These tools are usually deployed at times of transition: coming out of school, waiting for doctors’ and dentists’ appointments, in the car to their grandparents’ house, that sort of thing. This is the time when they struggle most with their behaviour and I whip out one of my not-so-secret weapons to help them cope.

handbag-numbered

Entertainment and distraction
To entertain and distract I carry fidgety/chewy toys for Charlotte (1), an I-spy book for Joanna (3), and colouring and puzzle books for both of them (7 and 8). If they get bored they can get grumpy very quickly. I’m fine with letting them get a bit bored at home so they learn to entertain themselves, but that’s not always what I want in the doctor’s waiting room. The sensory stuff helps to stop Charlotte chewing/breaking other things she happens upon – also a plus when we’re out and about.

Calming and comforting
To calm and comfort them we have snacks (5), reward stickers (6) – for cheering them up when they didn’t win the game/get a house point/get to sit where they wanted at lunchtime, and bubbles (9) – these are incredibly useful for calming our children down from a meltdown, because they regulate their breathing and distract them from the strop, all at the same time. I have learned to love bubbles, and so there’s always a slightly soapy ziplock bag in my handbag.

Health and hygiene
Our two are permanently covered in mud/pen/snot/lunch so I carry wipes (2) to try to make them presentable, and I also have plasters, not usually for actual injuries but for Charlotte’s many scratches and cuts – imperceptible to the naked eye – that require my attention and TLC, usually when there’s something she doesn’t want to do. Plasters are a kind of magic for Charlotte’s behaviour, and if it works, I’m going to go with it.

Self-care
Obviously those Freddos (4) are mainly there for me. (As if I need to spell that out.)
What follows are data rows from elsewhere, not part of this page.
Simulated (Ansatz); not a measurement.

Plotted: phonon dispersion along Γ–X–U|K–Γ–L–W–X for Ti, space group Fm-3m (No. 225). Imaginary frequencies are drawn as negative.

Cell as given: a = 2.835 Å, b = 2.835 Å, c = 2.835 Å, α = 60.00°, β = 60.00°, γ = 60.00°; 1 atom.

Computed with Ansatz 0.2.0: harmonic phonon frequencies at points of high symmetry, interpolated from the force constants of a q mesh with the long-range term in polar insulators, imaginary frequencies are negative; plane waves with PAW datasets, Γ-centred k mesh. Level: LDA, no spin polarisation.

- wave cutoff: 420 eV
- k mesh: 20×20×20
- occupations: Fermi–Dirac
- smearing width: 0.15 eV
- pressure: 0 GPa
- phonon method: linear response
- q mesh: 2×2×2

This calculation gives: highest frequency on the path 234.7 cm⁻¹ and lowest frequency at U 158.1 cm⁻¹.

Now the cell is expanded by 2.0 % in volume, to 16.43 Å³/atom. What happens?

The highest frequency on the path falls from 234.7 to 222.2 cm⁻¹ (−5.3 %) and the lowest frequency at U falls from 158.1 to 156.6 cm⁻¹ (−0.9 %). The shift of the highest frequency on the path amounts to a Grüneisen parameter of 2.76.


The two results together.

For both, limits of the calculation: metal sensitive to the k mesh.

I don’t usually have all of these with me unless it’s a long journey or there’s a likelihood of sitting in a waiting room for a while. But the snacks, stickers and bubbles are permanent fixtures, and the rest get added in depending on what I think is likely to be deployed on any given day.

I’m always on the lookout for small, portable things to help Joanna and Charlotte manage transitions and find that the party bag filler section of the supermarket can be brilliant for small entertainments. Amazon has lots of party bag fillers you can buy in bulk – things like those little plastic mazes, small notebooks, chewy bracelets, etc. I also whip the toys out of McDonalds happy meals before the children get hold of them (they really don’t need any distraction at mealtimes) and save the decent ones for producing when required.